UPDATE – Sadrists withdraw from Baghdad’s Green Zone


By Moayed al-Tarafi, Ali Jawad and Haydar Hadi

BAGHDAD (AA) – Supporters of firebrand Shia cleric Muqtada al-Sadr withdrew from Baghdad’s Green Zone Sunday after holding a sit-in for two straight days.

A protest leader, Ihlas al-Ubeydi, made a statement on behalf of all demonstrators to announce their conditional withdrawal.

“A technocrat government must be formed in a single parliamentary session. If not, the prime minister, president and parliament speaker will be discharged and then snap elections will be held,” al-Ubeydi warned.

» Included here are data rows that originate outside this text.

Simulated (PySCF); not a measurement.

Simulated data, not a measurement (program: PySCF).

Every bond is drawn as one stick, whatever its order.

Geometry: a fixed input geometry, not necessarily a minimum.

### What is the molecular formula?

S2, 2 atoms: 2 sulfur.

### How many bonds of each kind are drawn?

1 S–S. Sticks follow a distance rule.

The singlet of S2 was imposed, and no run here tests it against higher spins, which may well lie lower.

He also said that if their demands were not met then, “We will storm into the offices of the prime minister, parliament speaker and the president and start a civil disobedience action or a general strike.”

For the second day in a row, thousands of supporters had held a sit-in inside the Green Zone after storming parliament a day earlier.

The Iraqi army had responded to the escalations by declaring a state of high alert across the capital and sealing the city’s exits and entrances.

The heavily-fortified Green Zone houses a number of vital government institutions — including parliament — and foreign diplomatic missions.

Members of the Shia Hashd al-Shaabi (“popular mobilization”) militia, meanwhile, had reportedly deployed in southern Baghdad to guard against possible attacks by the Daesh terrorist group.

In a Sunday statement, Iraqi Vice-President Osama al-Nujaifi, head of the Sunni Al-Muttahidoon political bloc (which holds 25 seats in Iraq’s 328-member parliament), blamed Iraqi Prime Minister Haidar al-Abadi for the Sadrists’ recent escalations in Baghdad.

Al-Nujaifi criticized the government’s failure thus far to carry out promised reforms and address longstanding public grievances, which, he said, were the main reason for the ongoing demonstrations.

He also urged al-Abadi to be more decisive regarding calls for a proposed cabinet reshuffle and to foster partnerships with a view to fighting terrorism and government corruption.

Earlier the same day, al-Abadi directed the country’s Interior Ministry to find and arrest those responsible for “attacking security forces, citizens and members of parliament” one day earlier — a clear reference to al-Sadr loyalists.

Meanwhile, the National Iraqi Alliance, Iraq’s largest Sunni coalition, condemned the protests, saying it was contrary to the country’s constitution and the laws.

In a written statement, the coalition said Sadrists who stormed the parliament building and attacked lawmakers must face justice.

On Saturday, al-Sadr supporters forced their way into the Green Zone where they occupied the parliament building for several hours before withdrawing.

The move came after a scheduled session of parliament — in which MPs were slated to vote on a new cabinet lineup proposed by al-Abadi — was postponed after lawmakers failed to meet the required quorum.

Al-Sadr supporters eventually withdrew from the parliament building on Saturday evening and began a sit-in protest in Baghdad’s nearby Celebration Square.

Smaller pro-Sadr protests were seen in Iraq’s southern provinces on Saturday, held in solidarity with the Green Zone demonstration.

In recent months, al-Sadr supporters have staged several mass demonstrations in Baghdad with a view to pressing al-Abadi to appoint a government of “technocrats” untainted by corruption or sectarian affiliations.

Iraq ranks 161st out of 168 countries on Transparency International’s “corruption perceptions index”.